In the third quarter of the fiscal year 2025 (Q3 FY25), several prominent Indian companies have made significant strides in reducing their debt levels, reflecting robust financial health and strategic management.
Macrotech Developers (Lodha Group): Macrotech Developers reported a 12% reduction in net debt, bringing it down to ₹4,320 crore in Q3 FY25. This achievement is attributed to strong pre-sales and collections, with the company recording its highest-ever quarterly pre-sales of ₹4,510 crore, a 32% year-on-year increase. The company’s Managing Director, Abhishek Lodha, highlighted the robust performance and expressed optimism for continued growth.
Reliance Power: Anil Ambani-led Reliance Power turned its performance around in Q3 FY25, reporting a profit of ₹41.95 crore after a loss of ₹1,136.75 crore in the same quarter last year. The company significantly improved its financial position by reducing its debt-to-equity ratio from 1.61:1 at the end of FY24 to 0.86:1 by the end of Q3 FY25. Notably, Reliance Power now has zero bank debt and no defaults, with its net worth reaching ₹16,217 crore.
Vedanta Resources: S&P Global Ratings upgraded Vedanta Resources’ credit rating to “B” from “B-” after the company secured sufficient support for its debt restructuring plan. This plan reduces refinancing risks and improves the company’s capital structure by removing clauses that could have accelerated bond payments. This marks the third upgrade by S&P for Vedanta Resources in the year, reflecting the company’s efforts to strengthen its finances through strategic debt restructuring.
Bank of Baroda: India’s third-largest state-run lender, Bank of Baroda, has set a target to recover ₹10,000 crore from bad loans by the end of FY25. In the first quarter, the bank successfully recovered ₹1,005 crore from bad debts, primarily from small-ticket loans. This initiative is part of the bank’s strategy to improve its asset quality and financial stability.

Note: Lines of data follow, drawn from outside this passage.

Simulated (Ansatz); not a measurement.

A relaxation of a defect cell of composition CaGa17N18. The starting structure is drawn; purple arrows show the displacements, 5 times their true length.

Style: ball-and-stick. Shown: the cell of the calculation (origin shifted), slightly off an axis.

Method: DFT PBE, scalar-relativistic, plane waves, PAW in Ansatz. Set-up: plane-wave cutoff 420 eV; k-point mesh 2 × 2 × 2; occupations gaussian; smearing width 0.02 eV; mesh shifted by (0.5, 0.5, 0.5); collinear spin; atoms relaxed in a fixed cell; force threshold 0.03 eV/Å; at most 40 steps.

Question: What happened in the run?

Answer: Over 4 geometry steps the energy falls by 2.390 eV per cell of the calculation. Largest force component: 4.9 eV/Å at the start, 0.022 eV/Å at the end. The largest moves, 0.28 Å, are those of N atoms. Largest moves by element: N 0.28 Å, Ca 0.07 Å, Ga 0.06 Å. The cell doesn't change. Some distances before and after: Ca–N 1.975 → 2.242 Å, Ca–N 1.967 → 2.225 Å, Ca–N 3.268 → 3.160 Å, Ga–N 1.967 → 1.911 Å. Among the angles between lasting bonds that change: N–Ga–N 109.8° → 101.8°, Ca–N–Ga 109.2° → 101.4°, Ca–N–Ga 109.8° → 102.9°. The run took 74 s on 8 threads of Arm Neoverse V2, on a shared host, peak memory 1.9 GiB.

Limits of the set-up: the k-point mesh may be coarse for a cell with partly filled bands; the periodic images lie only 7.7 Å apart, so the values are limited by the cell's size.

HDFC Bank: In Q3 FY25, HDFC Bank reported that its deposit growth outpaced loan growth, with deposits rising by 4.2% to ₹24.53 trillion. This strategic move aims to improve the bank’s loan-to-deposit ratio, which had increased post its merger with its parent company, HDFC, in July 2023. The bank has been focusing on boosting deposits and moderating loan growth to maintain financial equilibrium.
These developments underscore a broader trend among Indian companies focusing on debt reduction and financial consolidation, positioning themselves for sustainable growth in the evolving economic landscape.